"Even when inconvenient, equality must be prioritized"
Elimination of discriminatory admissions policies in public schools a vital precursor to testing and enrollment
Buffalo’s public school system is riddled with problems and everyone knows it – now discriminatory policy poses yet another obstacle to providing children in Buffalo with effective – and equal – educational experiences.
Last year, three parents filed discrimination complaints with the U.S. Education Department’s Office of Civil Rights, alleging that the district’s criteria-based schools were excluding minority students from enrollment.
A federal investigation revealed that there were disproportionately low acceptance rates for minority students and changes to the admissions process will likely result in increased admissions of those students at five of the eight criteria-based schools in the district.
Parent leaders want the assessment period delayed until the consultant makes his recommendations, but Superintendent Donald Ogilvie and School Board President James Sampson have wholeheartedly and unwisely rejected the idea.
The consultant hired by the district to review admissions procedures – which typically includes letters of recommendation, records attendance and grades, assessment results and interviews – will look at all eight schools, a process that won’t be completed until Jan. 30.
Assessments of applicants are scheduled from Oct. 11 to Dec. 13, and therein lies the district’s predicament.
Ogilvie and Sampson have stated that no changes will be made to admissions processes until after the consultant generates his report. That’s understandable – the most effective revisions to a policy will be those backed by extensive research and an external perspective.
But the superintendent and president’s plan to move forward with admissions now would involve following current procedures – procedures that have been acknowledged as discriminatory and which require review and improvement that Ogilvie and Sampson themselves don’t deny as necessary.
Though it’s promising that the district hired a consultant and appears to be willing to listen to his recommendations and revise their policies as needed, Ogilvie and Sampson appear all too comfortable to maintain the discriminatory status quo for another year.
Students deserve equal access to participation in criteria based schools, and as soon as it became clear that the current methods don’t allow for that, those methods should have been deemed unacceptable and irrelevant.

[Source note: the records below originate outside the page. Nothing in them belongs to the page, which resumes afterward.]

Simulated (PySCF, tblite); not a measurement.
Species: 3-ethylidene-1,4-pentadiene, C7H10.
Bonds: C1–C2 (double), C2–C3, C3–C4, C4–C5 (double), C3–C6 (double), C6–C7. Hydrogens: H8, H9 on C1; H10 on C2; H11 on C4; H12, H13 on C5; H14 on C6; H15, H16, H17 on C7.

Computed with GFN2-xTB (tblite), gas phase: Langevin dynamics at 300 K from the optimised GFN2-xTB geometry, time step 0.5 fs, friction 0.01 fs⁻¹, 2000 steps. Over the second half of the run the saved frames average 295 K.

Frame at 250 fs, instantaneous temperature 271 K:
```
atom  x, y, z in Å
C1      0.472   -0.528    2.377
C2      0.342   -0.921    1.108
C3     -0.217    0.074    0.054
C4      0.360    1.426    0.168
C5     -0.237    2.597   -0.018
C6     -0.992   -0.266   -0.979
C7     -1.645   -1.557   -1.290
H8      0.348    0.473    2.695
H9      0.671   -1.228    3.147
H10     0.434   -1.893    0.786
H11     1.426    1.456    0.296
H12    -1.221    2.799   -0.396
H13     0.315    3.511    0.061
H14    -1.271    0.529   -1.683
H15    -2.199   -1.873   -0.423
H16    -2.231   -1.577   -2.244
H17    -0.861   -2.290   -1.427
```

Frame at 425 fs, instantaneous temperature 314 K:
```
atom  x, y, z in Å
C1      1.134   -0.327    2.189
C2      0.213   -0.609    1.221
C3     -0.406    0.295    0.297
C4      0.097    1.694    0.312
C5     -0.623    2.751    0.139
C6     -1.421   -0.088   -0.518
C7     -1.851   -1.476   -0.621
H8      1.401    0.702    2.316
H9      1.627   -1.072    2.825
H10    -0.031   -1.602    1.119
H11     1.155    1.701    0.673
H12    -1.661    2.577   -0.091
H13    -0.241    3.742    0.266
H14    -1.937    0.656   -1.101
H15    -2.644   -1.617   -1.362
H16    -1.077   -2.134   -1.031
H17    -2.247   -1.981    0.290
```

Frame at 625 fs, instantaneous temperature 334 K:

Even if a formalized revision of policy can’t be generated in time, with the consultant’s recommendations available by the end of January, it seems that the district would have ample time to employ an interim policy. One which at the very least attempts to address the most pressing problems.
Would delaying the admissions processes pose an inconvenience? Most likely. Would a temporary policy be inconvenient and imperfect? Probably. But whether or not the school district needs to be prioritizing equal access to education above all else isn’t even a question – or at least, it shouldn’t be.